The show's original home at Elstree studios in Hertfordshire was only intended to be used for two years, but has lasted since 1984.
However, the nearby replacement has been plagued with problems, going way over budget and schedule.
It was originally due to be finished by 2018, at a cost of £59.7m.
After filming began in the new Albert Square on Tuesday, a BBC statement said: "The investment in the BBC's longest-running TV serial drama and wider BBC Elstree Centre, enables improved HD for our audiences and enhanced filming options.
"EastEnders production are now able to explore new areas on screen and writers, producers and directors have greater freedom to drive further creativity."
In 2018, a critical report from the National Audit Office, the public spending watchdog, said the old set was no longer fit for purpose, but that the new set wouldn't deliver value for money in the way that was envisaged when it was planned in 2015.
Some of the problems were "built into" the project from the outset and "some of the reasons for the delays and cost increases could have been addressed earlier by the BBC", it said.

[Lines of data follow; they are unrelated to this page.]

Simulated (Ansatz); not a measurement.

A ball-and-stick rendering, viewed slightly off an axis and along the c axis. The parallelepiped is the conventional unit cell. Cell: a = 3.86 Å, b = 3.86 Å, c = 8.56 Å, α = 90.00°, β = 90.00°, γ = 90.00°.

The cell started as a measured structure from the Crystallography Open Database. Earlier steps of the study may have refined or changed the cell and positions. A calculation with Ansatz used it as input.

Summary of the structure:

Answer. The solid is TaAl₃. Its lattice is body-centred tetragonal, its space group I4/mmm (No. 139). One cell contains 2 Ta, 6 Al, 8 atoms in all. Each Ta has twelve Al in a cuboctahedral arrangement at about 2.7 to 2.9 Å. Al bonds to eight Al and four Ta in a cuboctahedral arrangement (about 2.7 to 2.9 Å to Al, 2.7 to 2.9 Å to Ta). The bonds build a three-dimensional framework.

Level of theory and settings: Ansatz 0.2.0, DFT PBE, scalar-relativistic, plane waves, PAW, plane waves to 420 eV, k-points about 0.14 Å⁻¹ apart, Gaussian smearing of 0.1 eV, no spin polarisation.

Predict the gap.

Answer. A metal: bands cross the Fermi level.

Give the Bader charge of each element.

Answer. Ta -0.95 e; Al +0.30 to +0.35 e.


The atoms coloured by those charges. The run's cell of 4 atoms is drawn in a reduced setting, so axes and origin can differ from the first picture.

The following year, MPs on the House of Commons Public Accounts select committee described the construction as "flawed from the start", saying the BBC was "complacent" and had made "fundamental planning mistakes".
At the time, the broadcaster "strongly rejected" the notion that it had been complacent, explaining that there had been "challenges along the way, including construction market issues beyond our control, and working on a brownfield site".